Seriously, best year ever, anyone?
TIME reports: "He’s gotten the most votes in TIME’s completely unscientific reader Person of the Year Poll with 5.6 million votes. Not bad for a man who didn’t make an official public appearance until 2010.
"This doesn’t mean Kim is TIME’s Person of the Year. That choice is made by the editors of TIME and will be revealed Dec. 19 on the Today show, on TIME.com and via TIME’s Twitter handle. The poll allows readers to weigh in on the people—and things (Hello, Curiosity Rover!)—whom they think influenced the news, for better or worse, in 2012."
Here's the original take on why Kim should be named Person of the Year:
North Korean leader, Kim Jong-un, has cooked up a storm of amusement in recent weeks being named by The Onion as the Sexiest Man Alive for 2012. His reported “devastatingly handsome, round face, his boyish charm and his strong sturdy frame” aside, he has featured heavily in this year’s media since taking power formally in April 2012 following his father’s death. He is a key political figure in today’s international affairs, which has been demonstrated when he was added to this year’s Forbes power list.
Currently, Kim Jong-un is sitting in pole position, well ahead of all the other candidates, in the TIME reader’s poll, but it’s down to the editors to decide!

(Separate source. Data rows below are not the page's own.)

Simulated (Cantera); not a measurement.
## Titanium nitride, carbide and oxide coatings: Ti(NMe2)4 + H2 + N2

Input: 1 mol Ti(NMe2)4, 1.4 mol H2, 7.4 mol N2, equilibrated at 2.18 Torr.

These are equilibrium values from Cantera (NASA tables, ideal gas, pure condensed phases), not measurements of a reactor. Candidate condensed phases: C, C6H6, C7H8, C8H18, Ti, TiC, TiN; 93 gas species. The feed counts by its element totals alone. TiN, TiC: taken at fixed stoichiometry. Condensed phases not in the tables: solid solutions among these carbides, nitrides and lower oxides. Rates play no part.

Behind his seemingly inexperienced and youthful facade, he has managed to consolidate his grip of power in North Korea by ousting his rivals at home, and has taken firm foreign policy decisions which other nations wouldn’t have had the courage to take, making him an international concern.
Within six months of taking power, Kim Jong-un has alienated the U.S., and put his country on the right track to developing nuclear warheads that may have the potential to hit the U.S. within the coming years. The possibility for new food aid offers coming from the U.S. has also been shunted, following North Korea’s defiant launch of a rocket in April, leaving millions of ordinary North Koreans struggling to avoid starvation. The confidence Kim Jong-un must have in his country’s position, power and ability, to either help the people himself or his indifference to their suffering, is beyond an outsider’s comprehension of this secret state.
Perhaps more surprising is Kim Jong-un’s policy towards China, given the level of dependence North Korea has on China both politically, and most crucially, economically. Relations have been rocky as the North Korean leader has on too many occasions defied the Chinese: for example, Chinese vice minister of foreign affairs, Fu Ying, visited North Korea shortly after Kim Jong-un took power to warn the leader not to carry out a ballistic missile test. The Chinese request was ignored and it went ahead anyway.
The uncertainty surrounding what North Korea will do next is a rare unifying topic between the U.S. and China, especially whether Kim Jong-un will follow in his father’s footsteps and carry out a further nuclear test as happened in 2006 and 2009. Kim Jong-un is keeping his cards very close to his chest, which is heightening tensions in the international community in anticipation that something could happen beyond its control.
Kim Jong-un is by no means a force of good for the world, as human rights violations are commonplace in North Korea. Most notably, a North Korean army chief was executed by a mortar round earlier this year. Many incidents go unreported however, with orders to kill defectors, public executions and sending people to political prison camps still persisting today. Many subjects live in a climate of fear and repression, only consolidating Kim Jong-un’s power at home further.
The grip Kim Jong-un has over the U.S., China and the international community in general in their fears of North Korea becoming a nuclear power, and the control he possesses at home, ticks both the influence at home and influence abroad boxes. These points alone would give the TIME editors enough reasons to choose Kim Jong-un as its “Person of the Year,” without even awarding him added kudos for a unicorn lair being discovered in his secretive country, or him being the “sort of man woman want, and men want to be” as suggested by The Onion.